Hello Gilles,

thank you for your help. I disabled ACPI in the kernel as another desperate try 
while hunting down my problem, now I will enable it again. 

I mainly opted for kernel version 3.2.21 as we need a 3.2 kernel because of 
some other software we have to use in the project and the adeos patch for 
3.2.21 came with the xenomai 2.6.2.1 tarball. Could you suggest another 3.2 
kernel version, or would you discourage me from using a 3.2.x kernel at all?

Regards,
Tobias

-----Ursprüngliche Nachricht-----
Von: Gilles Chanteperdrix [mailto:[email protected]] 
Gesendet: Mittwoch, 7. August 2013 20:01
An: Tobias Luksch
Cc: [email protected]
Betreff: Re: [Xenomai] Problems with running Xenomai on Core i5

On 08/07/2013 03:38 PM, Tobias Luksch wrote:
> Hello,
> 
> (Some key data to begin with: kernel v3.2.21, xenomai v2.6.2.1, 
> ipipe-core-3.2.21-x86-5.patch as within the 2.6.2.1 xenomai release, 
> all on Ubuntu 12.04 with gcc 4.6.3)
> 
> 
> currently I am trying to use Xenomai on an embedded PC with an Intel 
> Core i5 CPU (M520 @ 2.40GHz). While debugging processing times of our 
> application, I encountered strange non-determinism, i.e. parts of the 
> program doing only computations (w/o any mutexes etc.) sometimes took 
> more than twice the time to compute than usual.
> 
> So I wrote a simple test program (attached) based on 
> examples/native/trivial-periodic creating a 1000Hz loop. In each 
> cycle, a few
> 1000 sine functions are computed, with measuring the time it takes to 
> do so. I would expect a rather constant computation time, but I see 
> significant jitter (average duration ~0.09ms, jitter up to +-40%).
> 
> What's more, when I generate heavy CPU load on the linux side, the 
> computation time for the sine functions drops to about 0.06ms and 
> shows no more significant jitter at all. As soon as I stop producing 
> CPU load, computation time and jitter go up again.
> 
> Running the same test program on a laptop with an Intel Core2 Duo and 
> same kernel version, kernel settings, and xenomai version runs as 
> expected: constant computation time, very low jitter, no influence by 
> adding load on the linux side.
> 
> To me it looks like some power management feature of the CPU is 
> kicking in. I have disabled (hopefully) all relevant features in the 
> BIOS (like EISS, TurboBoost, Idle Modes, ...) and in the kernel (CPU 
> frequency scaling, ..., config file of me latest try is attached), 
> /proc/cpuinfo always shows the same frequency. Still I get the behavior 
> described above.

The config file lacks CONFIG_ACPI, you should enable ACPI, only 
CONFIG_ACPI_PROCESSOR should be disabled.

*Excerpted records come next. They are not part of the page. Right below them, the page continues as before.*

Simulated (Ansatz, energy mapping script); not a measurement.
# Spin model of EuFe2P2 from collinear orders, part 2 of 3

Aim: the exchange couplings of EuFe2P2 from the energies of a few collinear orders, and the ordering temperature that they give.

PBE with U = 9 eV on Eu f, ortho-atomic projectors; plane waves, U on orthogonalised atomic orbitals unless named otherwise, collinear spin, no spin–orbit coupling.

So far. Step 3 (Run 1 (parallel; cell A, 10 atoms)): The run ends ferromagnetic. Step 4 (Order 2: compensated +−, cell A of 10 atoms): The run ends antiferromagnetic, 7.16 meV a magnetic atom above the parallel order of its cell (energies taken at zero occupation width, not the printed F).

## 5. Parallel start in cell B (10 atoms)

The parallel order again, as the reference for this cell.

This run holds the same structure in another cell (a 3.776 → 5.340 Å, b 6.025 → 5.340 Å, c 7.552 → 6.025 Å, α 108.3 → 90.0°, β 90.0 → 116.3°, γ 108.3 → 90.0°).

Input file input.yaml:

Other than that, you should not use 3.2.21, this version is known to have 
issues with xenomai. Also, since you are using a Debian based system, you may 
try to add:
deb http://www.xenomai.org/debian squeeze main

to /etc/apt/sources.list, then do

apt-get update
apt-get install xenomai-keyring
apt-get update
apt-get install linux-image-3.5.7-xenomai-2.6.2.1

-- 
                                                                Gilles.